Jack Kerouac - You wrote Visions of Gerard, one of the most honest and refreshing pieces of writing I've ever had the pleasure to come across.
BUT THEN YOU WROTE ON THE ROAD. A book which consists almost entirely of 'here I am with my cool friends, going across this cool country, having a cool time, meeting cool people!'. A book that has all the literary depth of a petrie dish and isn't nearly as interesting. Worse, you inspired a cult of personality about yourself that I find almost as irritating as the majority of your writing.

Allen Ginsburg - Congratulations. Howl IS one of the best poems of the 20th century. Unfortunately everthing else you've written since then has been crap. Your dubious efforts to ride your own coat tails in a pathetic attempt to remain relevant are nothing less than heartbreakingly sad.

*Honorary Mention*

Bob Dylan - Hey! Your writing DOESN'T totally suck. Unfortunately, you write some of the worst music in the history of mankind. For the love of God, please stop recording it.

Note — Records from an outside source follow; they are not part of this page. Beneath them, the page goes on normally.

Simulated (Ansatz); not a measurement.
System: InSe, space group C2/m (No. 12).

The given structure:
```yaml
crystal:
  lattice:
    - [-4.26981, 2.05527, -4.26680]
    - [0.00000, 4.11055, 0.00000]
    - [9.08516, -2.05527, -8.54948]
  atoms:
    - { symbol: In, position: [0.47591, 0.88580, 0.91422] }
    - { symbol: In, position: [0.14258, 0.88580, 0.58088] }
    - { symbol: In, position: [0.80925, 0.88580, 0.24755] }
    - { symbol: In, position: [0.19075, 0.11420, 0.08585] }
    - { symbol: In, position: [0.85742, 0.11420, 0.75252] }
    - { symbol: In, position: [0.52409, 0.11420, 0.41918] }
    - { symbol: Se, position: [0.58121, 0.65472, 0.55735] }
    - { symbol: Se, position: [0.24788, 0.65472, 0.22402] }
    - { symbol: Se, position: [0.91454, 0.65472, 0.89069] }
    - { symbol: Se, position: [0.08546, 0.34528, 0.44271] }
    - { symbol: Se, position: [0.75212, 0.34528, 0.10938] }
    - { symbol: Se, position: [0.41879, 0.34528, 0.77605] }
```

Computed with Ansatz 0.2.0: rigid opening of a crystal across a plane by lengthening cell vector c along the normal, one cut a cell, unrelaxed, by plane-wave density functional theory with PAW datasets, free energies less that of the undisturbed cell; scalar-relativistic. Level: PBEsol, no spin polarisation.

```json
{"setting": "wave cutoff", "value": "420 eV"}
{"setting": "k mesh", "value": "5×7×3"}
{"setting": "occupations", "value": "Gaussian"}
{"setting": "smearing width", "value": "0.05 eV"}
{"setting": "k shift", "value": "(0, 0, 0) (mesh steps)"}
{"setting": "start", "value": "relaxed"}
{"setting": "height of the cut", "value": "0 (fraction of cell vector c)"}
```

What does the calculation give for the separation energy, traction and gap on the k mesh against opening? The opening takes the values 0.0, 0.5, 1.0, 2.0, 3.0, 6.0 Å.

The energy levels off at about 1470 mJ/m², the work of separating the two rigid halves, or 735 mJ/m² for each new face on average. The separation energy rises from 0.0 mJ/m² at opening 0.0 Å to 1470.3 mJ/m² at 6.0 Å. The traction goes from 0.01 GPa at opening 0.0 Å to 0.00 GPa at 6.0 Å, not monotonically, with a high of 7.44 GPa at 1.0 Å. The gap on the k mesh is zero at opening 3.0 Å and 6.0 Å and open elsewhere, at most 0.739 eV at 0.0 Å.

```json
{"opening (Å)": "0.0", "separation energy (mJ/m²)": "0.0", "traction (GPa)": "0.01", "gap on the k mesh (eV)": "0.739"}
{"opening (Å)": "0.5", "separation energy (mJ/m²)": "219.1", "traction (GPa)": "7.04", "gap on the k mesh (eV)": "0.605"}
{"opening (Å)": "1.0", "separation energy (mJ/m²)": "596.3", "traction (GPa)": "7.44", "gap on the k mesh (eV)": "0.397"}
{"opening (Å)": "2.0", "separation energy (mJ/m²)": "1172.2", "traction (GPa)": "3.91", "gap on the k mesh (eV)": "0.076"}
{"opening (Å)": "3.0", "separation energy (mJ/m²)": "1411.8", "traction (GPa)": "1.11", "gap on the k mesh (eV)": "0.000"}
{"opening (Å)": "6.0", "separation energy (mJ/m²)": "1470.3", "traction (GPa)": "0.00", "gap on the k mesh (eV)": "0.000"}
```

message 2: by Alex (last edited Aug 25, 2016 12:02PM) (new)

Alex (alexinmadison) | 64 comments I love Steve.

message 3: by Xysea (last edited Aug 25, 2016 12:02PM) (new)

Xysea  (xysea) Oh, so totally.

And I'm afraid I have to add Burrough's Naked Lunch. I've read it a couple of times and it's really aggravating. The style is annoying, and I don't get the whole 'chronic drug-taking makes me a genius' thing. I think they may have made Burroughs interesting for a short time, but they made him a dreadful writer.

I tend to like Beat Poetry slighty more. I like Ferlinghetti, Diane DiPrima and Anne Waldeman. Most of them studied with William Carlos Williams, whose poetry I really love.

And I couldn't agree more about Ginsburg.

message 4: by Michael (last edited Aug 25, 2016 12:02PM) (new)

Michael Word to Kerouac's drunk-ass grandma. I read enough of OTR to get the point of it ... as it was ... and then I gave it back.

message 5: by Christen (last edited Aug 25, 2016 12:02PM) (new)

Christen | 61 comments OMG Sherri....stop it! I'm at work!!!! ROTFLMAO!

The scene from Funny Face was awful awful horribly awful. I thought about taking the movie out of my VCR and throwing up on it, but what a cute rest of the movie. I'm a Hepburn fan.

Remember a few months ago when they revived that scene for the Gap straight leg jeans commercial? They tried to spin that the scene in reality was her dancing because she was so joyful rather than dancing out of anger and spite. I tried explaining to my boyfriend, who's never seen the movie, why that was wrong on so many levels, but for some reason he didn't seem to care. Only I did I guess. But seriously what a total bastardization of that movie. Shame on you, Gap. I hope you fall into yourself.

message 6: by Christen (last edited Aug 25, 2016 12:02PM) (new)

Christen | 61 comments And they kept playing that quote "A girl's got to dance." Please. Your straight leg jeans do not make me want to dance...they just make me imagine how uncomfortable I'd be in them.

message 7: by Xysea (last edited Aug 25, 2016 12:02PM) (new)

Xysea  (xysea) lol Sarah!

message 8: by Ann M (last edited Aug 25, 2016 12:03PM) (new)

Ann M | 39 comments Okay, okay. I have to play devil's advocate here. You have to understand the kind of censorship, in publishing and society, that fueled the craziness of the Beats. They (over)-did us a favor, imo, breaking through that stifling 50s mentality, and are remarkable for that alone, as well as some flights of genius. It *is* genius to realize that you can live and write completely differently from the way society insists you do it. It's a little bit much to do it so to excess, maybe, but still a worthy fight and worthy combatants. (I wouldn't have dated any of them, mind.)

Ginsberg, whose seminars in poetry I have taken, was a great and generous teacher. For the closest thing you will see to this now that he is gone, see the Paris Review's Beat Writers at Work, which has not only a Ginsberg chapter, but a chapter written from the notes of one of his students for a semester. I recommend it. He was inspiring.

message 9: by Kay (last edited Aug 25, 2016 12:03PM) (new)

Kay | 20 comments As a Brit, I have to say that the whole Beat thing looks really weird from over here. And I've never quite got to grips with Ginsberg - who always seems to need a good bath and a hot meal and a night's sleep and a good editor in the stuff I've read. But as mentioned so often, this is about gender, culture, age and circumstance shaping our views, and one of my dearest friends, a Norwegian anthropologist, thinks I'm emotionally limited because I can't 'get' Howl. Quite possibly so, we British are noted for it, after all!

message 10: by Ann M (last edited Aug 25, 2016 12:05PM) (new)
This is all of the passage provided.